Yesterday I shared how I started in copywriting at $15 per hour. Today I want to investigate what makes people pay $400 or more per hour for my time nowadays.

First, it’s important to note that only the right people will pay the right price. As I said over and over, your market dictates the rules.

But what makes these people value our services and products soo much more?

Entrepreneur Alex Hormozi has a great model for thinking about value:

Value= (Desired outcome x likelihood of achieving it) / (time it takes x effort or sacrifice required).

So first it’s important you nail what people want (their desired outcome). That’s your value proposition. Without a specific and compelling one, you’re doomed.

Second, the likelihood they’ll achieve that outcome. That’s dictated by your experience, proof and authority. Reason why I would charge $15/hour seven years ago and why I charge way more today.

Outcome and likelihood are counterbalanced by the time it takes for people to achieve it and the effort they will have to put in. This is how you phrase the unique value your product or service offers.

The less time and effort it takes my clients, the more they will pay.

I would charge $400 /hour for done for you work, but I’d charge way less for a course (also the course would require much less of my time).
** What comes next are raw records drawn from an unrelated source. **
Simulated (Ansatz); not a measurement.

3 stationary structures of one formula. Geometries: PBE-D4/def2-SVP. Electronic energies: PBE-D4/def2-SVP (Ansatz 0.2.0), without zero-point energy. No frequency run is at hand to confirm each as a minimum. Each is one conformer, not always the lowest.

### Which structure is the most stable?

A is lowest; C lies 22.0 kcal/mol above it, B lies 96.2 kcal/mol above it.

If you think of it in these terms, it’s pretty easy to see why some of the millionaire entrepreneurs would charge unbelievable sums for their time. More often than not, you can’t even buy it.

They amassed so much proof and authority in helping others achieve their desired outcome, that time and effort are not even factors you’d consider.

It’s like that story about a woman who approached Picasso in a restaurant, asked him to scribble something on a napkin, and said she would be happy to pay whatever he felt it was worth. Picasso complied and then said, “That will be $10,000.”

“But you did that in thirty seconds,” the astonished woman replied.

“No,” Picasso said. “It has taken me forty years to do that.”

And it’s why when I spend a couple of minutes looking at a website for someone I get these kinds of replies.

Sometimes I feel guilty! But it’s simply because we, ourselves struggle to see and value the intangibles.

The wrong people too (like the woman with Picasso), won’t see and won’t think about the intangible value you bring to the table.

But the right ones will and will gladly pay for them.